When one particularly boorish passenger — Michael Gladis’ Keith — is found harpooned in his quarters, Rufus and Imogene realize the case may have connections to the murder that brought them together decades earlier. They have to work together to figure out whodunnit before the ship docks, but Keith won’t be the last victim.
After a while, my notes on Death and Other Details stopped listing plot details and just became a string of other works that the series was directly or indirectly referencing, or simply reminding me of. It’s a list that starts with Knives Out and its sequel, but it’s not like Knives Out isn’t its own greatest hits list of references. So really the list starts with the collected works of Agatha Christie and subsequent self-aware pastiches like The Last of Sheila, before getting into obvious comparisons like the wealth-mocking hijinks of The White Lotus or the post-modern cheekiness of The Afterparty.
Everything fits so neatly into the genre conventions that it’s almost impossible for any of the red herrings or character reversals to be even slightly surprising. I ran out of things I was curious to learn. The series is oddly self-satisfied in its discovery that the genre can be used for eat-the-rich class-warfare undercurrents, as if that critique hasn’t been foundational to these stories since Sherlock Holmes and “Murders in the Rue Morgue.” Hulu’s Culprits did the same thing last month with the heist genre, proudly “uncovering” its Robin Hood-y aspects.
The class critique is indeed one of the things Death and Other Details does most proudly, albeit rarely with insight. There’s more creativity to the way the series delves into the peculiarities of memory and subjectivity, as Imogene and Rufus are constantly going into and out of the other’s versions of past and present events. Sometimes the show handles these flashbacks and untrustworthy recollections in clever ways, and sometimes you can see the formal effort without quite feeling the payoff.
Visible effort but inconsistent payoff is one of the show’s most frequent states of being. The production design on the ship and the costumes for its affluent guests are generally superb, but the setting never stops feeling like a series of soundstages — and never for a second gives the impression of being a ship at sea. With its pervasive self-awareness, Death and Other Details wants to acknowledge the genre’s contrivances and artificiality, but it tries to have its feet grounded in the real world at the same time, floundering in the balance.
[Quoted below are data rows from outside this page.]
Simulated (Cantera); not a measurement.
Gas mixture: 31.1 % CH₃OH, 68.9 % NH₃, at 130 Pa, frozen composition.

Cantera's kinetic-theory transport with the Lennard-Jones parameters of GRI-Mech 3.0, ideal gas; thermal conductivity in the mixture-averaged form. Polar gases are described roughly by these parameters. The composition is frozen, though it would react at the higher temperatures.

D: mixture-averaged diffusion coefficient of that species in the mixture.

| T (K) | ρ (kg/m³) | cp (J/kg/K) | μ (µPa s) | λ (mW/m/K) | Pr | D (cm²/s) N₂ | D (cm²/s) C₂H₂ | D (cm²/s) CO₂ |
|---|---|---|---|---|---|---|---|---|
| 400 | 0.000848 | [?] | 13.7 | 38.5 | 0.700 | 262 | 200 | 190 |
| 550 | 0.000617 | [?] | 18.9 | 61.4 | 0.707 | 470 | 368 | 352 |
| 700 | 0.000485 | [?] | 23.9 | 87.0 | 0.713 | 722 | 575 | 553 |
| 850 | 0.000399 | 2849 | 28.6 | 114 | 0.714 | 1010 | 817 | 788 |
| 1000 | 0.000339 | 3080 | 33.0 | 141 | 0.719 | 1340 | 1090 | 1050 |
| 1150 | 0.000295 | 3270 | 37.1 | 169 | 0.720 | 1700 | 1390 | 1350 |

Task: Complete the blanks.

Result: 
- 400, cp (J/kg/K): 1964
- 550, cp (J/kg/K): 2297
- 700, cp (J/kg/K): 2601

Leaning more in the direction of that artificiality, the performances are generally archly fun, dominated by outlandish and inexplicable accents (Patinkin’s stagey British tones and Linda Emond’s hilarious pseudo-Scandinavian cadences are the easiest to place) or theatrical stylization (Beane’s blond bob remains immaculately intact even after all-night sexual trysts, which are frequent in a show that isn’t for kids).
Production enjoys playing dress-up with Beane, and Beane enjoys getting to embody an assortment of feisty vamp archetypes. She’s better trading semi-witty barbs with Patinkin or generating steamy chemistry with both Garcia and Kohli than plumbing her character’s dramatic depths.
Going back to that uncomfortable balance of heightened and real, Beane has to make Imogene feel like a real person and struggles, whereas Patinkin just revels in the buffet of scenery-chewing that actors get to do in these “world’s greatest detective” roles. Somehow, in all of the pandering that the creators are doing to fans, they don’t contrive any excuse to have Patinkin sing, which I only mention because Patten, a Tony winner for Jagged Little Pill, is handed a gratuitous karaoke scene that she tears into magnificently.
Burns, Zhou, Gladis and especially Lu have the most memorable of the supporting performances, all benefiting from “Nobody is quite what they seem!” inevitability. Having 25 or 30 half-developed characters who each present broadly in one direction and then are pushed broadly in the opposite direction for the sake of a twist becomes exhausting in a hurry.
I’d have preferred five genuinely complex characters to two dozen attractive chess pieces, which is Death and Other Details in a nutshell. Maybe 75 percent homage and 25 percent revisionist, Death and Other Details consistently stands out for doing the most, but rarely stands out for doing the best.